Friday, May 3, 2019

Son of Godzilla Is A Goofy Trifle About Gigantic Monster Father/Son Bonding

The very first Godzilla movie is a relatively serious affair meant to provide social commentary on the dangers of nuclear power in the mid-20th century. Naturally, subsequent follow-up's would look at such a grim allegorical set-up and proceed to take the gigantic lizard monster into more goofy directions that would eventually involve Godzilla duking it out with a massive gorilla. I'm not sure anyone behind the original Godzilla feature could have predicted where the Godzilla saga would go tonally but Son of Godzilla shows that there is merit, albeit heavily flawed merit, in taking the Godzilla mythos in an unabashedly silly direction. 


How exactly does Godzilla get a son? The answer to that question does not get answered here. Instead of a bird's-and-the-Rodan conversation, an island populated by a bunch of human scientists is home to a gigantic egg containing a little lizard critter by the name of Minilla. A trio of praying mantises just repeatedly hit the egg until it hatches and unveils the newborn creature. Shortly thereafter, Godzilla, answering distress calls sent out by Minilla, shows up on the island to serve as the new father figure for Minilla. The human scientists try to find a way to escape the island as Godzilla teaches his new son how to be a proper monster.

Typical child sidekicks in movies are motor-mouthed hyperactive youngsters full of quippy lines and snark. That is not true of Minilla. From the moment he's born, Minilla is the very definition of pathetic, he's the Milhouse van Houten of monsters. He just wriggles on the ground at the feet of three praying mantises and he gets hardly anymore helpful or assertive from there. Writers Shinichi Sekizawa and Kazue Shiba really lean into Minilla being a newborn since it feels like the character is barely capable of taking a few steps without crumbling to the ground. No wonder Minilla called out for Godzilla's aid, I can't imagine how he would have survived an hour without this iconic monster's help.

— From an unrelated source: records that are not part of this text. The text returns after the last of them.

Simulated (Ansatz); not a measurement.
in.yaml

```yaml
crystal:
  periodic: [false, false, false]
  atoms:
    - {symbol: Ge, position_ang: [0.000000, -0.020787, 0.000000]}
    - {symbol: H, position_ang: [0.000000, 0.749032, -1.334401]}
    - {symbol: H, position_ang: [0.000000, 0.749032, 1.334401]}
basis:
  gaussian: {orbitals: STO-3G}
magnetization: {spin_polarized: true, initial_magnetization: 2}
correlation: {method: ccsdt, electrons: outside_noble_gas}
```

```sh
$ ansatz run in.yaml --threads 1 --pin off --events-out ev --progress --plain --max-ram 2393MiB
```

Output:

Amusingly, Son of Godzilla decides to have Godzilla and Minilla's time together be less like a master teaching some sort of fighting technique to a pupil and more like a father/son fishing trip on The Andy Griffith Show (if Andy Griffith was capable of having atomic-breath and destroying cities). Screentime is dedicated to adorably silly sequences like Godzilla trying to teach his adopted son how to properly use his atomic-breath while another scene shows Minilla being rowdy while Godzilla tries and takes a nap. Godzilla and Minilla's time spent together is the kind of stuff Cat Stevens songs are made up of. How delightful!

It's not all just games of catch and listening to 80's rock for this father/son duo though, there's also scenes in Son of Godzilla dedicated to Godzilla beating the every living snot out of evil monsters. The best moments in these scenes involves Godzilla repeatedly slamming a giant praying mantis onto the ground. For other monsters, such a move would be overkill, but for Godzilla, it feels like just the kind of bombastically violent demise he'd dish out to an adversarial monster. Of course, right after slaughtering massive bug monsters, Godzilla returns to his duties as a father. Finding a balance between work and fatherhood is important whether you're a human male or an iconic cinematic monster.

Anything involving Godzilla and the monsters in Son of Godzilla ranges from amusingly dorky to just plan fun, especially since some of the enemy monsters, namely a large spider, are brought to life through well-realized visual effects work. Because it's a Godzilla movie, the human characters are a snooze and the first twenty minutes focused exclusively on them and not Godzilla is a chore to get through. If you can make it through that opening stretch, though, you'll be rewarded with how the rest of Son of Godzilla relies so much on the amusingly feeble antics of Minilla, a tiny monster so pitiful you can't help but find him endearing.